This is a whole other class of pizza people.
Seriously, just drink that in for a few more seconds.
Okay I’m done blowing my own horn, down to business. I’ve blogged about socca pizza before, but the original version, while delicious, isn’t one of the healthiest dishes in my repertoire. Sure, it’s a world away from traditional pizza, but it’s still laden with copious amounts of vegan cheese and sauteed toppings.
This on the other hand is light but filling and immensely flavourful. The combination of spinach, dried herbs and fresh basil makes for the most deliciously fragrant crust – plus how pretty is that green?

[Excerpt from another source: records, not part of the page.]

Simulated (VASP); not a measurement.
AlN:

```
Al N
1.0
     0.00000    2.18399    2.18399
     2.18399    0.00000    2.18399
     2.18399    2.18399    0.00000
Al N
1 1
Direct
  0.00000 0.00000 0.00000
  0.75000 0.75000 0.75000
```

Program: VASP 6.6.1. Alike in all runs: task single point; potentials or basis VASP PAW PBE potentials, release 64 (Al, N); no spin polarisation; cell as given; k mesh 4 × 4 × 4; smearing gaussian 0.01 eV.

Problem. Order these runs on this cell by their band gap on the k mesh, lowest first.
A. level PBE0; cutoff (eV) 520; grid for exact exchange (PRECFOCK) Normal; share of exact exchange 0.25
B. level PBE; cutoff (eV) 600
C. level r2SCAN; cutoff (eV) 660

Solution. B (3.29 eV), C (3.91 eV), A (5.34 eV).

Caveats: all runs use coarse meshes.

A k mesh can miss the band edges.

Beet, Hummus and Avocado Green Socca Pizza
(Soy and GF)
Serves 1
For the socca crust:
- 1/2 cup gram flour (chickpea/garbanzo bean flour)
- 1/4-1/2 cup of water
- 1 large handful of spinach
- 1/4 fresh basil
- 1 tsp oregano or herbs de provence
- 1 tbsp olive oil
- 1/2 tsp sea salt
For the toppings:
- 1/4 cup homemade hummus of choice
- 1 medium cooked beet – thinly sliced
- 1/2 a small avocado – thinly sliced
- Red onion slices
- Parsley, black pepper and fresh basil to top (optional)
- In a blender or food processor, add all the socca ingredients and half the water then blend. Add the rest of the water in a thin stream or gradually to thin out as needed. you’re looking for a noticably thick batter – not as watery as regular socca.
- Heat some cooking oil in a pan over a medium flame, then pour in the batter and allow the edges to set before transferring to your grill (broiler) or oven. Cook for approximately 4 minutes, then flip and cook for an additional 2-3 minutes or until edges are crispy but the centre is tender. My oven/grill cook things miraculously fast so I’m always bad at estimating bake times – use your chef’s intuition.
- Allow to cool for a couple of minutes then smother with toppings. Hummus, beets, avocado, fresh herbs and red onions were my picks but feel free to customise this to your heart’s content.
Served alongside a simple yet flavoursome salad of carrots, raisins and walnuts in a cinnamon balsamic dressing.
If you’re not a fan of beets (crazy?) tomatoes would work equally well here. And olives. And artichoke hearts.
I might just have to make this again tonight. Not sure why I say that like it’s a bad thing – because it really isn’t. Seriously I implore you to make this (and you know I mean business because that’s not a word I use often), you won’t be sorry.
One of my friends recently told me that she’d happily “eat the way I do” if the ingredients weren’t so hard to find, so in her honour I’ve made it my mission to use more easily found ingredients in my recipes – expect a lot more hurry-up vegan s tyle posts.
A quick run-down of the above ingredients and you will note that there is not a chia seed in sight:
Chickpea/gram/besan flour – widely available in most supermarkets (Bahraini readers – this is also called Kabab flour) as well as Indian/ethnic foods markets.
The rest (spinach, basil, herbs etc.) are typical run of the mill ingredients, and feel free to use packaged, restaurant bought or canned(shudder) hummus if need be.
Now how’s that for an accesible, healthy and most importantly delicious vegan pizza?